Friday, October 13, 2023

It happens every year...the making of the Halloween costume chaos


 “Mrs. Dunn! Mrs. Dunn!” I heard as I finished the dishes one morning.

Arriving at the door, there was Pickles, and her sidekick, Puddles.

“Mrs. Dunn, we’ve run out of needle and thread!” said Pickles.

“And my scissors are dull,” said Pancakes.

Oh Lord, please help us all, I thought. And then I remembered...Halloween was not far off.

“You aren’t supposed to make costumes requiring sharp objects, remember?” I asked.

“But I need the scissors! I’m going to be a real pancake, with syrup and butter!” said little Pancakes the baby goat.

“Why don’t we see what everyone has going on,” I said, dreading to see what awaited me.

When we got to the barn, little Hannah was sitting alone and looking quite glum.

“I don’t want a costume this year,” she said.

“And why not?” I asked.

“Because the peoples wouldn’t let me enter my pumpkin into the Pumpkinfest,” she said.
“They said they only take whole pumpkins, and Ollie ate most of mine,” Hannah said.

“It was a wonderful pumpkin!” said Ollie the goat as he crashed through the room.

“Well Hanna, maybe you can be a pumpkin this year then,” I suggested.

She sighed. I moved on to look at the mess before me­-cardboard, scissors, ribbons, paper, cloth, and seed bags.

In the back corner, I could hear deep sighs and a bit of cussing. It was Helen, one of the elder goats, trying to thread a needle.

“How in the world does the fashion industry ever get any clothes made? I’ve been trying to thread this needle for hours,” she said. I stepped in and helped her, although I struggled too.

“What are you making?” I asked.

“I am making a fish, so little Puddles can say “I am a Puddles with a fish.”

Brilliant
, I thought.

Earnest the pig ventured over.

“I think it’s better when you make the costumes. There is quite a bit of chaos, and soon we have to prepare for the nativity scene,” the pig told me.

“Let’s just get through Halloween first,” I said.

Pickles came rushing through the scene.

“Does anyone have anything that looks like long, brown hair?”

“And your costume is?” I asked.

“I am going to be Sophia Loren,” she said. “What are you going to be, Mrs. Dunn?”

“Terrified. Terrified until all the sharp objects are back in a box,” I said glibly.

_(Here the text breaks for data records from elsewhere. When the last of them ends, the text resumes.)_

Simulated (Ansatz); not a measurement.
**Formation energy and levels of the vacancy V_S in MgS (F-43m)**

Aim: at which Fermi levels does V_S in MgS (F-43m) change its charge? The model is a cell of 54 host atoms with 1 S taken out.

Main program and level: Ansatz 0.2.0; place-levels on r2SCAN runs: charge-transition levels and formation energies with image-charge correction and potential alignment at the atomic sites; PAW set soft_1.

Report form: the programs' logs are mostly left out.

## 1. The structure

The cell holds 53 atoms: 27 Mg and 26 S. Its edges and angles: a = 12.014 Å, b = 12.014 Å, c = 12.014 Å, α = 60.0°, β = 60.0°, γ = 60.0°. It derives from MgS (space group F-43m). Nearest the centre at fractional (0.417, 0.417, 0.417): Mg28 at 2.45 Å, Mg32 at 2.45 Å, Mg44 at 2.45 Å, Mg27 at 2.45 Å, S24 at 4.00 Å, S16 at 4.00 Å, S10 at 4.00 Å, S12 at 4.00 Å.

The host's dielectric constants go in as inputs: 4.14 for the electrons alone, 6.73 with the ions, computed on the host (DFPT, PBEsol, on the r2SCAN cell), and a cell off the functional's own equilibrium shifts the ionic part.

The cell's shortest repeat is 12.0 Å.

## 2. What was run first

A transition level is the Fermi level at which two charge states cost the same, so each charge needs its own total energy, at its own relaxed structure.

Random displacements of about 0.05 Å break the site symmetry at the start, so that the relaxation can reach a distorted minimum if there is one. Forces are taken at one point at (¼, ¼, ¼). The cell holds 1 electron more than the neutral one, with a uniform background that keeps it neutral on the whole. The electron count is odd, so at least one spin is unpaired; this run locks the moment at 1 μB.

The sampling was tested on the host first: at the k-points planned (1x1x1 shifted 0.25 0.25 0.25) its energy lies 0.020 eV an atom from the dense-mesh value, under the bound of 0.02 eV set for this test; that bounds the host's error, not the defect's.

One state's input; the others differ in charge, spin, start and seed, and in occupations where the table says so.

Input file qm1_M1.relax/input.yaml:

As I walked back to the house, I remembered that months ago as a lark I got a little wig for the pug– don’t judge me. I found the wig and returned to the barn.

“Pickles, I can’t believe I’m saying this, but maybe this will help with your Sophia Loren outfit,” I said.

Pickles was thrilled.

I returned to the house and went about my business.

“Mrs. Dunn,” said Lumpy the pug, “have you seen my wig? I need it for my Three Stooges costume.”

Oh dear me. I thought. Now I’m in a real pickle.